Reply to Garcia et al.: Common mistakes in measuring frequency-dependent word characteristics

The concerns expressed by Garcia et al. (1) are misplaced due to a range of misconceptions about word usage frequency, word rank, and expert-constructed word lists such as LIWC (Linguist Inquiry and Word Count) (2). We provide a complete response in our paper's online appendices (3). Garcia et al. (1) suggest that the set of function words in the LIWC dataset (2) show a wide spectrum of average happiness with positive skew (figure 1A in ref. 1) when, according to their interpretation, these words should exhibit a Dirac δ function located at neutral (h_avg = 5 on a 1–9 scale). However, many words tagged as function words in the LIWC dataset readily elicit an emotional response in raters as exemplified by “greatest” (h_avg = 7.26), “best” (h_avg = 7.26), “negative” (h_avg = 2.42), and “worst” (h_avg = 2.10). In our study (3), basic function words that are expected to be neutral, such as “the” (h_avg = 4.98) and “to” (h_avg = 4.98), were appropriately scored as such. Moreover, no meaningful statement about biases can be made for sets of words chosen without frequency of use properly incorporated.

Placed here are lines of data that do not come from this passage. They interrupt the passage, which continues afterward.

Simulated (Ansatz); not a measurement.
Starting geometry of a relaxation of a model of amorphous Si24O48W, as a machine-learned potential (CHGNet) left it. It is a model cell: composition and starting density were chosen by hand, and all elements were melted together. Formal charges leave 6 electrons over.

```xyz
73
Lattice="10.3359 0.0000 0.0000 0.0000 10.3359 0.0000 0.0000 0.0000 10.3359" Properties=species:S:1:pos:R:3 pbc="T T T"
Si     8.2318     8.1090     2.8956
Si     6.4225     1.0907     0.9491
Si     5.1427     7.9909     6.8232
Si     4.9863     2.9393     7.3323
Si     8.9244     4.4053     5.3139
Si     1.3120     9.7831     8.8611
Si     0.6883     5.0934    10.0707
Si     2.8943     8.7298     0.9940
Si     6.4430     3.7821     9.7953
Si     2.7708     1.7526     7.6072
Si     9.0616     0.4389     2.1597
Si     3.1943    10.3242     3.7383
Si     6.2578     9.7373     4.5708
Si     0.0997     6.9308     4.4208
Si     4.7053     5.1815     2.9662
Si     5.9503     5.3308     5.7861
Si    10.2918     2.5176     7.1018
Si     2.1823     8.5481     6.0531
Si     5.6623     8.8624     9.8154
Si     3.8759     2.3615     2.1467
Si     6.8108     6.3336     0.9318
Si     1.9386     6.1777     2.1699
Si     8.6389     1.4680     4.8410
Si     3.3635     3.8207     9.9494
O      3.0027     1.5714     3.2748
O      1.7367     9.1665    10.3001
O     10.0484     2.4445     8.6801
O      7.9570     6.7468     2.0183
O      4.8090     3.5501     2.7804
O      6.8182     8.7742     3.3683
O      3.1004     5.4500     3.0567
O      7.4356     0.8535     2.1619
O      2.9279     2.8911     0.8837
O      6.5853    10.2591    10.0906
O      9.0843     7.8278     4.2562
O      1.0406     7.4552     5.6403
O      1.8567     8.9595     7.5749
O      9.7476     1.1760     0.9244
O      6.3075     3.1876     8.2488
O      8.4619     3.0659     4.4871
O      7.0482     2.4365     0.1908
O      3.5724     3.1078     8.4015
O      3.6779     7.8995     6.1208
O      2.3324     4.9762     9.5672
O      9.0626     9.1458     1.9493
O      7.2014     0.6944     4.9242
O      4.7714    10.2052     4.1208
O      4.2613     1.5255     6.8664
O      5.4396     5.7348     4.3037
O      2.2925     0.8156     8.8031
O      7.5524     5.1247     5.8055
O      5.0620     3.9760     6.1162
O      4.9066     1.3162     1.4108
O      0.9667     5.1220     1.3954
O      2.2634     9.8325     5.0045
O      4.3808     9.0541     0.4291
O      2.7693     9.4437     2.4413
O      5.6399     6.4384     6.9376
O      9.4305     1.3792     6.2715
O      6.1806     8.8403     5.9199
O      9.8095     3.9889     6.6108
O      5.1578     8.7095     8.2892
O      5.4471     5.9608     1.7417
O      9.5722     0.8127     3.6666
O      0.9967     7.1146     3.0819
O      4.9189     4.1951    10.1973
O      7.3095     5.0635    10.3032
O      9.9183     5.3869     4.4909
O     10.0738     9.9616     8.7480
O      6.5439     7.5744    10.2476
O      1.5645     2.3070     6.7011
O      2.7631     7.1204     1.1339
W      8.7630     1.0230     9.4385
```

Garcia et al. (1) compare our work on English with a similar sized survey by Warriner et al. (4). Warriner et al. generated a merged list of 13,915 English words, the bulk of which are a list of lemmas taken from movie subtitles, a mismatch with the corpora we used in creating our English word list labMT (language assessment by Mechancical Turk). In figure 1B of ref. 1, Garcia et al. make a flawed comparison between the two word lists because the words behind each histogram are not the same. For shared words, the minor difference in median h_avg of 0.07—much less than the observed positivity bias—cannot be because of our use of cartoon faces (emoticons). The earlier Affective Norms for English Words (ANEW) study upon which we modeled our work (5) also uses cartoons and yet found a lower median for words shared with Warriner et al. (5.29 versus 5.44) (4). All three datasets agree well in more general statistical comparisons (4).

In attempting to say anything about a given quality of words as it relates to use frequency within a specific corpora, a complete census of words by frequency must be on hand, otherwise uncontrolled sampling issues arise. In Fig. 1A, we plot average happiness as a function of frequency of use for the word list Garcia et al. (1) created from Google Books. The scatter plot is clearly unsuitable for linear regression. We show an estimate of cumulative coverage at the bottom, which crashes soon after reaching 5,000 words.

Fig. 1.

(A) Scatterplot of h_avg as a function of word usage frequency for the English Google Books word list generated by Garcia et al. (1). Uncontrolled subsampling of lower frequency words yields a poor candidate for linear regression. The lower curve provides a coarse estimate of cumulative lexicon coverage as a function of usage frequency f using Zipf’s law f_r ∼ f₁r⁻¹ inverted as r ∼ f₁/f_r. The rapid drop off begins at around rank 5,000, the involved lexicon size for Google Books in labMT (2). (B) Scatterplot of h_avg as a function of rank r for the 5,000 words for Google Books contributing to labMT, the basis of our “jellyfish” plots (2). (C) The same data as in B but now plotted against the inverse of usage frequency. The approximate adherence to Zipf’s law f ∼ r⁻¹ means there is no substantive loss of information if regression is performed on the correct transformation of frequency. Linear regression fits for the first two scatterplots are h_avg ≃ 0.089 log₁₀ f + 4.85 and h_avg ≃ −3.04 × 10⁻⁵ r + 5.62 (as reported in ref. 3). Note difference in signs, and the far weaker trend for the statistically appropriate regression against rank in B. Pearson correlation coefficients: +0.105, −0.042, and −0.043 with P values 6.15 × 10⁻²⁶, 3.03 × 10⁻³, and 2.57 × 10⁻³. Spearman correlation coefficients: +0.201, −0.013, and −0.013 with P values 6.37 × 10⁻⁹², 0.350, and 0.350 (B and C must match). The Spearman analysis indicates that an assumption of a nonmonotonic relationship between h_avg and rank r is well supported.

Sampling issues aside, Garcia et al. (1) state that regression against frequency f is a better choice than using rank r because information is lost in moving from f to r. However, the general adherence of natural language to Zipf’s law, f ∼ r⁻¹, provides an immediate counterargument, even acknowledging the possibility of a scaling break (6). Fig. 1B shows how use rank is well suited for regression, and is the basis for the “jellyfish” plots we presented in our work (3). In Fig. 1C, we present how h_avg behaves as a function of 1/f, illustrating both the error in choosing log₁₀ f and that our results will be essentially unchanged if we regress against 1/f.